Using the Pipeline
Setting up the Pipeline
Get the code
- Clone the repository (opens in a new tab) or download the source code of a specific release (opens in a new tab).
- Create a virtual environment using
python3.11 -m venv .venv
- Always activate the virtual environment using
source .venv/bin/activate
- Install the dependencies using
pip install ".[dev]"
orpdm sync --group dev
We highly recommend using PDM (opens in a new tab) - a Python package manager - over pip. PDM uses a pdm.lock
file - next to the pyproject.toml
file - to pin the dependencies to specific versions. pdm sync
installs the exact same dependencies on every system, hence errors are less likely not to be reproducible.
In our chair, we moved many projects from Poetry (opens in a new tab) to PDM (opens in a new tab) because Poetry uses its own pyproject.toml
schema in contrast to PDM, which uses PEP standards (PEP 508 (opens in a new tab), PEP 517 (opens in a new tab), PEP 621 (opens in a new tab)). Pip or any other tool can work with these PEP standards, but if Poetry has an issue, you cannot just use another tool - this happened to us a few times.
Configure it on your system
- Install System Dependencies: e.g.
sudo apt install unzip gfortran
- Use the
config/config.template.json
to create aconfig.json
file. - Set up the metadata locally or remotely (see metadata guide)

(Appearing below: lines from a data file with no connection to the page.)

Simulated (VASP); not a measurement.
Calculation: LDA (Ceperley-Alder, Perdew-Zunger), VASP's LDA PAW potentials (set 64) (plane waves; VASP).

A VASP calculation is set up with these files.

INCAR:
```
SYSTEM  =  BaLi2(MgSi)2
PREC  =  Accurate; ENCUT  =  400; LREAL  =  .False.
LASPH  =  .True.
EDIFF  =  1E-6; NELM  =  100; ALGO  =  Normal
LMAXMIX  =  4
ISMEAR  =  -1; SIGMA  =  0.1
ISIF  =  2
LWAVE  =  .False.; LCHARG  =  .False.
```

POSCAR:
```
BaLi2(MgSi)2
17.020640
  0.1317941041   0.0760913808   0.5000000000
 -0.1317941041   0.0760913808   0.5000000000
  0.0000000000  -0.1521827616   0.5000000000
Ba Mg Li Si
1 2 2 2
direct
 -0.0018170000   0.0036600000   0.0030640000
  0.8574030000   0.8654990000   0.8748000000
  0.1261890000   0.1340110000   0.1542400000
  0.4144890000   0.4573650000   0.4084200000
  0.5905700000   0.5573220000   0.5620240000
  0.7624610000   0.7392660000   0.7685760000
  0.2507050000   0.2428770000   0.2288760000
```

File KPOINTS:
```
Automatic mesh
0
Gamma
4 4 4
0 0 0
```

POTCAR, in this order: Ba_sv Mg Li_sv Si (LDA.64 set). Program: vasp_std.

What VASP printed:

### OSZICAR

Run the tests to ensure everything is working
- Test the pipeline using
pytest -m "integration or quick or ci" --verbose --exitfirst tests/
- Test the actual retrieval using
pytest -m "complete" --verbose --exitfirst tests/
Celebrate if the tests pass
- Run
curl parrot.live
Use the CLI to run the pipeline
The following sections describe how to trigger the different pipeline processes using the CLI. Whenever calling the CLI, it will validate the integrity of your local config.json
file and output a message if your system is not correctly configured.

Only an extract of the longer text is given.